In the short film about the Astoria Boxing Club there was mention of the positive impact boxing can have on people. This is not new, boxing has saved many famous fighters across the years. Champions such as Ali and Tyson are just two.
Over on Ross Training there was a post about an amazing underground boxing club that was set up by an old pro boxer called Nilson Garrido. Not an ordinary club as we would know it as this club is housed under on of Sao Paulo’s highway viaducts. Garrido wanted to bring boxing to the poor and with it a sense of purpose and hope.
The use of low tech equipment is spectacular, tyres to hit and lift, old car and truck parts to use as further resistance training devices. It’s certainly rough and ready and has developed with other sports being on offer too.
In another Reuters report from, this time from Chapeu Mangueira favela in Leme, a slum bordering Copacabana there is Nativo an ex-gang member who now competes and teaches MMA.

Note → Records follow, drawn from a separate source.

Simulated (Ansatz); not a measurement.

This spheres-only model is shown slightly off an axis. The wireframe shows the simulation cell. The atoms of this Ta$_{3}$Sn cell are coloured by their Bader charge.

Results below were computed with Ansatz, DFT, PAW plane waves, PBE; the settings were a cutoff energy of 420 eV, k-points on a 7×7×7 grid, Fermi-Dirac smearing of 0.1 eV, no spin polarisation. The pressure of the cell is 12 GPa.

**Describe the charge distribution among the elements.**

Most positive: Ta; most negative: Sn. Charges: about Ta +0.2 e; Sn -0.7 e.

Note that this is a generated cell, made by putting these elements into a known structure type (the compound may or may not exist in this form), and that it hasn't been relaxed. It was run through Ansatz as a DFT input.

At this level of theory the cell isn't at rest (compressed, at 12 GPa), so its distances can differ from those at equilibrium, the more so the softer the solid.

On being arrested for drug offences Nativo was pushed into taking up BJJ and eventually moved onto MMA. He has won the first four fights in his feldgling career. Although not outside, training is not in a UFC super-gym. Martial Arts training again provides purpose and hope for some very poor people.
Similar to the viaduct boxing academies in Sao Paulo, but this time in one of the largest urban slums in the world the Muay Thai gym, 96 Penang is situated under one of the city’s expressways. Again training provides more than an activity as the author puts it
the dedicated people who run the gym, offering the kids of Klong Toei a place to find confidence, self-respect, love and a sense of meaning in a world where drugs, violence, prostitution and death are a fact of life
Once more, equipment is anything but nice and shiney but the sweat and toil is tangible in this fantastic report. Martial arts training is a worldwide phenomenon, with people training for a multitude of reasons. In all the examples of training in this post people get a huge amount beyond just training while there is not a sniff of McDojo or a hint of Health & Safety, just real gritty backstreet boxing, MMA and Muay Thai.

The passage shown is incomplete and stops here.